Pope Francis started his five-day visit to South Korea by making a public speech in English for the first time and riding inside a compact Kia hatchback.
The pope read a 10-minute speech in English at the Presidential office in Seoul, noting Korea’s lack of peace, challenges facing solidarity and reconciliation, and the need to educate the young. Although he did not directly mention North Korea, the references were clear, with his speech following an address by South Korean President Park Geun-hye, who dedicated most of her message slamming the North.
“Catholics in North Korea had been stripped of their assets, religious leaders kidnapped and murdered,” she said at the welcome ceremonial speech. The South Korean government is “trying best to follow the road of peace, instead of war and nuclear weapons,” she stressed.

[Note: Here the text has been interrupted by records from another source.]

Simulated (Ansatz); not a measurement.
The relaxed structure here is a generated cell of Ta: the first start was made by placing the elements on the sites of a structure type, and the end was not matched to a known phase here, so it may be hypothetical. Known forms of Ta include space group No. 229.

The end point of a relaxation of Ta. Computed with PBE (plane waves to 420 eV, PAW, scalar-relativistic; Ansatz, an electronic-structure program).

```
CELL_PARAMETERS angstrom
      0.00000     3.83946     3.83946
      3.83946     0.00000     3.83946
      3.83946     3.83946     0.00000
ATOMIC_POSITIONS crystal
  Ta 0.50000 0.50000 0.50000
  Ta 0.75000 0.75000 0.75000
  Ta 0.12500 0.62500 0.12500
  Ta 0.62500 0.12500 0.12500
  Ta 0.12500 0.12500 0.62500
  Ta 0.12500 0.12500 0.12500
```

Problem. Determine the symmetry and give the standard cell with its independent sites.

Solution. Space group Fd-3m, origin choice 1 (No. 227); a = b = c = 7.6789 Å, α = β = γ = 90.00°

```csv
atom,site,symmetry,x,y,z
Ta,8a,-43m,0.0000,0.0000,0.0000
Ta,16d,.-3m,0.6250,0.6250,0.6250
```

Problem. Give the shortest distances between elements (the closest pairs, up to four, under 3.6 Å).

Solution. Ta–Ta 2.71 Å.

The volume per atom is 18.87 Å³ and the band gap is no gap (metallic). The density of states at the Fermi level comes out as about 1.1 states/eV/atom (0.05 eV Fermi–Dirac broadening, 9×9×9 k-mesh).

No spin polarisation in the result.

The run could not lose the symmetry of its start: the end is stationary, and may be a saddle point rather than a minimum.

“We trust the pope’s wish is also a denuclearized Korean peninsula,” she said.
Before the pope’s arrival, North Korea test-fired three short-range projectiles from Wonsan, the North’s eastern coast. Two more were fired after he landed. The projectiles flew about 135 miles, according to the Ministry of Defense. North Korea this year has conducted an unusually high number of artillery tests expressing anger over joint military exercises between the United States and South Korean forces.
Excitement and anticipation is high in the streets of Seoul with images of the pope decorating roadside banners and subway stations, mega-size welcome posters hanging from buildings and Korean television stations broadcasting his every public moment.
Pope Francis, 77, has been studying his English to communicate better with the English-speaking Asians without a translator, according to a news release by the preparatory Committee of the Papal Visit to Korea. He sent a video message in English to the Philippines last year, but never a public speech.
“English is the only universal language that he could communicate with people in Asia,” said Lionel Jensen, Associate Professor of East Asian Languages and Cultures at University of Notre Dame.
”It’s a symbolic gesture, making an overture to connect with the Asian youth, but it does put an enormous amount of pressure on him that his English is understandable.”
Unlike his predecessors Pope John Paul II and Benedict XVI, who fluently spoke eight and seven languages, respectively, Pope Francis normally speaks Italian at public appearances, at times – but rarely – his mother tongue, Spanish. In his biography, El Jesuita, written by Sergio Rubin, he had admitted difficulties in learning phonetics of English words because he is “tone deaf.”
For South Koreans, it was the pope’s choice of a modest, locally made Kia Soul car that fascinated the public rather than his new attempt at an English speech. The papal ride from the airport to the city was broadcast live, showing images of the entourage in the dark gray car escorted front and back by dozens of luxury SUVs and police motorbikes.
“It was just funny, how he climbed into a tiny car like a cat going for a small cozy space,” said Kim Ji-hwan, a journalism student in Seoul. “It’s humbling and at the same time respectful. The Korean Protestant priests at mega-churches ride Mercedes-Benz.”
The five-day papal visit is tightly-scheduled, with the pontiff expected to travel more than 620 miles. He plans to meet with children; relatives of the 300 victims, mostly school children, from the sunken Sewol ferry in April; the disabled; immigrants; as well as officials.